WILLPOWER

WILLPOWER

Posted on 04. Sep, 2012 by in Marketing Fitness

When psychologists isolate the personal qualities that predict “positive outcomes” in life, they consistently find two traits: intelligence and self-control.  (Book by Napoleon Hill-THINK AND GROW RICH).  People with more confidence in their ability and their self-worth tended to be happier and more successful.  Progress generally comes not from theories but from someone finding a clever way to test a theory.  *Self-control is a vital strength and key to success in life (SW).

If you’re trying to resist temptation, you may find yourself feeling the forbidden desires more strongly just when your ability to resist them is down.  Ego depletion thus creates a double whammy:  Your willpower is diminished and your cravings feel stronger than ever.  People often conserve their willpower by seeking not the fullest or best answer but rather a predetermined conclusion.  Emotional control is uniquely difficult because you generally can’t alter your mood by an act of will.  New Year’s resolutions all compete with one another.  Each time you try to follow one, you reduce your capacity for all the others.  A better plan is to make one resolution and stick to it.

When people have more demands for self-control in their daily lives, their hunger for sweets increases.  It’s not a simple matter of wanting all food more-they seem to be specifically hungry for sweets.  Women on the whole have fewer problems with self-control than men.  EAT YOUR WAY TO WILLPOWER-Feed the beast-Sugar works in the lab, not in your diet-when you eat, go for the slow burn-when you’re sick, save your glucose for your immune system-when you’re tired, sleep.  Self-control without goals and other standards would be nothing more than aimless change, like trying to diet without any idea of which foods are fattening.

For most of us, though, the problem is not a lack of goals but rather too many of them.  *”Let all your things have their places; let each part of your business have its time (SW).”  Main consequences of conflicting goals:  You worry a lot-you get less done-your health suffers, physically as well as mentally.  Proximal Goals=Short Term Objectives-Distal Goals=Long Term Objectives.  Preparation is time-consuming, because it takes much longer to make thirty daily plans than a broad plan for the month without any daily details.  (Book by David Allen-Getting Things Done: The Art of Stress-Free Productivity).

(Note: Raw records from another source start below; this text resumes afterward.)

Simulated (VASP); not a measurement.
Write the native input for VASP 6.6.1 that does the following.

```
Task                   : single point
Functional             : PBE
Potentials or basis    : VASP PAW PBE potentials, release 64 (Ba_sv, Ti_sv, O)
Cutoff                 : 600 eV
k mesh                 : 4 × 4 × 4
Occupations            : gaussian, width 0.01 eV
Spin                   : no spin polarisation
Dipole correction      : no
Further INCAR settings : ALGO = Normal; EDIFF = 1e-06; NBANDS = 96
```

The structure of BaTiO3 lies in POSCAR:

Everything that has not been done-Do It-Delegated-Dropped or Deferred.  Will making decisions deplete your willpower and make you vulnerable to temptation, most people say no.  They don’t realize that decision fatigue helps explain why ordinarily sensible people get angry at their colleagues and families, splurge on clothes, buy junk food at the supermarket, and can’t resist the car dealer’s offer to rustproof their new sedan.  Decision making depletes your willpower, and once your willpower is depleted, you’re less able to make decisions.  If your work requires you to make hard decisions all day long, at some point you’re going to be depleted and start looking for ways to conserve energy.  Closing a door on an option is experienced as a loss.  *Self-Awareness evolved because it helps self-regulation (SW).  When trying to make changes to your finances, keep them at 20 percent until you get things under control.

For contentment, apparently, it pays to look at how far you’ve come.  To stoke motivation and ambition, focus instead on the road ahead.  Public information has more impact than private information.  Misregulation, the mistaken belief that buying something will regulate your mood for better, when in fact you’ll just feel worse afterward.  The more the body suffers, the more the spirit flowers.  “It’s easy to diet when you are not hungry”.  People who draw up a contract without a financial penalty or a referee succeed only 35 percent of the time, whereas the ones with a penalty and a ref succeeded nearly 80 percent of the time, and the ones who risk more than one hundred dollars do better than those who risk less than twenty dollars-at least according to what is reported to stick.com.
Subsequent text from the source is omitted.